Live somewhere long enough, and you’re bound to start taking the elements for granted that give the place its magic. The antidote, of course, is to look at them from a new perspective. And when it comes to Boston, whether you’re newly arrived or learning the city’s history for the first time—or just trying to better understand and appreciate your own backyard—there’s no better way to do it than via human power. The following three urban adventures each connect a sampling of Boston’s most famous historic sites. From a bike path that traces Paul Revere’s ride to a running loop tagging three iconic Boston views, these routes will enhance any visit or at least help you see your hometown in a whole new light.
Run: The Boston Trifecta
Just shy of 6 miles, this road-running loop connects three of Boston’s most iconic attractions (Fenway Park, Boston Common, and the Charles River) via a system of verdant greenways. Along the way, you’ll pass the famous Good Will Hunting Bench in Boston’s oldest public garden, cruise by the spires of Trinity Church, and encircle the fragrant Kelleher Rose Garden.
To do the loop, start in Boston Common (if you’re taking the T, get off at the Boylston Stop). Head east to enter the Boston Public Garden. Here, you’ll jog around clockwise (keep an eye out for swans in the lagoon) until you gain the Commonwealth Avenue Mall, a long strip of tree-lined walks and monuments that stretches a little over a mile.

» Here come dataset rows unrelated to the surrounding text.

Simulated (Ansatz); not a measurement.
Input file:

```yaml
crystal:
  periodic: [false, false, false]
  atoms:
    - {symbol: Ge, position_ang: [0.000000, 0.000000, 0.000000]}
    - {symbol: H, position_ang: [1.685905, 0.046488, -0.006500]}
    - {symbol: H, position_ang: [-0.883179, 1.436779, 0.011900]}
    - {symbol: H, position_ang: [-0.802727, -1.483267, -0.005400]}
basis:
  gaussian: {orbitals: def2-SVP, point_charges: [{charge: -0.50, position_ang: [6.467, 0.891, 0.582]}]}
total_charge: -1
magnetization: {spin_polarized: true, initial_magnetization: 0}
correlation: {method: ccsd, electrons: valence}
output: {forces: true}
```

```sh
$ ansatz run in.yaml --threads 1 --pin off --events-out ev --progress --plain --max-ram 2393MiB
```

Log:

At the end of the mall, head south through Charlesgate Park and loop through the Back Bay Fens until you get to the rose garden. Here, head north to skirt around the Fenway Park field and try to catch a whiff of Cracker Jack and fresh-cut grass. Just northeast of the field, use a pedestrian bridge to cross Storrow Drive and gain the Charles River Bike Path. A little over a mile later, you’ll use another bridge to exit the bike path. This will take you south back toward Boston Public Garden and the start of the loop.